Skip to content

Text-to-Speech Providers

A TTS provider implements IJarvisTextToSpeechProvider to speak text aloud through the node's audio output. The node calls the provider after receiving a response from the Command Center.

Interface Reference

from abc import ABC, abstractmethod

class IJarvisTextToSpeechProvider(ABC):
    @property
    @abstractmethod
    def provider_name(self) -> str:
        """Unique name for this provider. Example: 'jarvis_tts'."""
        ...

    @abstractmethod
    def speak(self, include_chime: bool, text: str) -> None:
        """Speak the given text aloud.

        Args:
            include_chime: If True, play a chime sound before speaking.
            text: The text to synthesize and play.
        """
        ...

    def play_chime(self) -> None:
        """Play the built-in chime sound (sounds/chime.wav).

        This is a helper method available to all providers. Call it from
        your speak() implementation when include_chime is True.
        """
        ...

The play_chime() method is a built-in helper that plays sounds/chime.wav through the system audio. You do not need to implement chime logic yourself --- just call self.play_chime() when include_chime is True.

Built-in Implementations

JarvisTTS

The primary TTS provider. Proxies text through the Command Center's media endpoint, which forwards it to the jarvis-tts service (Piper TTS). Supports streaming PCM audio for low latency.

class JarvisTTS(IJarvisTextToSpeechProvider):
    provider_name = "jarvis_tts"

    def speak(self, include_chime: bool, text: str) -> None:
        if include_chime:
            self.play_chime()

        # Request streaming PCM audio from the TTS service
        response = self.jcc_client.post(
            "/api/v0/media/tts/synthesize",
            json={"text": text},
            stream=True,
        )

        # Play PCM audio chunks as they arrive (low latency)
        for chunk in response.iter_bytes():
            self.audio_player.play_pcm(chunk)

Streaming: JarvisTTS uses streaming PCM to minimize time-to-first-audio. The TTS service begins sending audio data before the entire text is synthesized, so the user hears the beginning of the response while the rest is still being generated.

EspeakTTS

A local fallback provider that uses the espeak command-line tool. No network connection required --- useful for offline operation or as a lightweight alternative.

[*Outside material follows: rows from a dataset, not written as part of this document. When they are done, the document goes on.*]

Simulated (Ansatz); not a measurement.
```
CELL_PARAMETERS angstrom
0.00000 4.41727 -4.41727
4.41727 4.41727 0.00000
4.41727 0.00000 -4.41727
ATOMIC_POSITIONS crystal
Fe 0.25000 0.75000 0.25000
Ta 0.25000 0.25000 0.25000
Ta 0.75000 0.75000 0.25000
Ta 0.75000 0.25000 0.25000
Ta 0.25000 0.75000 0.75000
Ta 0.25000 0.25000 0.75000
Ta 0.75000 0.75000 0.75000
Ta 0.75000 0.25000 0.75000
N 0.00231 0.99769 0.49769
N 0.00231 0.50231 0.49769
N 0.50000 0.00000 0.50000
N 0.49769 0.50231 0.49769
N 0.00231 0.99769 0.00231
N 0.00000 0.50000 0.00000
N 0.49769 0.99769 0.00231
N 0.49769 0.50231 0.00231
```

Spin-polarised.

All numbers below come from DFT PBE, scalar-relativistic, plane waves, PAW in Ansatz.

class EspeakTTS(IJarvisTextToSpeechProvider):
    provider_name = "espeak"

    def speak(self, include_chime: bool, text: str) -> None:
        if include_chime:
            self.play_chime()

        # Generate WAV to a temp file using espeak
        with tempfile.NamedTemporaryFile(suffix=".wav", delete=False) as tmp:
            tmp_path = tmp.name

        subprocess.run(
            ["espeak", "-w", tmp_path, text],
            check=True,
        )

        # Play the generated audio file
        self.audio_player.play_file(tmp_path)
        os.unlink(tmp_path)

Trade-offs: espeak produces robotic-sounding speech but works offline, requires no API keys, and has near-zero latency. It is a good fallback when the Jarvis TTS service is unavailable.

Writing a Custom Provider

Here is an example that uses macOS system voices via the say command:

from tts_providers.base import IJarvisTextToSpeechProvider
import subprocess

class MacOSSayProvider(IJarvisTextToSpeechProvider):
    @property
    def provider_name(self) -> str:
        return "macos_say"

    def speak(self, include_chime: bool, text: str) -> None:
        if include_chime:
            self.play_chime()

        # Use macOS built-in "say" command with the Samantha voice
        subprocess.run(
            ["say", "-v", "Samantha", text],
            check=True,
        )

Save as tts_providers/macos_say_provider.py, then set "tts_provider": "macos_say" in your node config.

Here is a more advanced example using a cloud TTS API with audio streaming:

from tts_providers.base import IJarvisTextToSpeechProvider
import httpx
import tempfile
import os

class ElevenLabsProvider(IJarvisTextToSpeechProvider):
    @property
    def provider_name(self) -> str:
        return "elevenlabs"

    def __init__(self):
        self._api_key = self.secret_service.get_secret("ELEVENLABS_API_KEY")
        self._voice_id = self.secret_service.get_secret("ELEVENLABS_VOICE_ID") or "default"

    def speak(self, include_chime: bool, text: str) -> None:
        if not self._api_key:
            logger.error("ELEVENLABS_API_KEY not configured")
            return

        if include_chime:
            self.play_chime()

        response = httpx.post(
            f"https://api.elevenlabs.io/v1/text-to-speech/{self._voice_id}",
            headers={
                "xi-api-key": self._api_key,
                "Content-Type": "application/json",
            },
            json={
                "text": text,
                "model_id": "eleven_monolingual_v1",
            },
        )

        if response.status_code != 200:
            logger.error(f"ElevenLabs API error: {response.status_code}")
            return

        # Write audio to temp file and play
        with tempfile.NamedTemporaryFile(suffix=".mp3", delete=False) as tmp:
            tmp.write(response.content)
            tmp_path = tmp.name

        self.audio_player.play_file(tmp_path)
        os.unlink(tmp_path)

Chime Behavior

The include_chime parameter is True when Jarvis is responding to a voice command (indicating "I heard you, here is my response"). It is False for proactive speech (announcements, timers, etc.) where a chime would be unexpected.

The built-in chime file is located at sounds/chime.wav. To use a custom chime, replace this file or override play_chime() in your provider.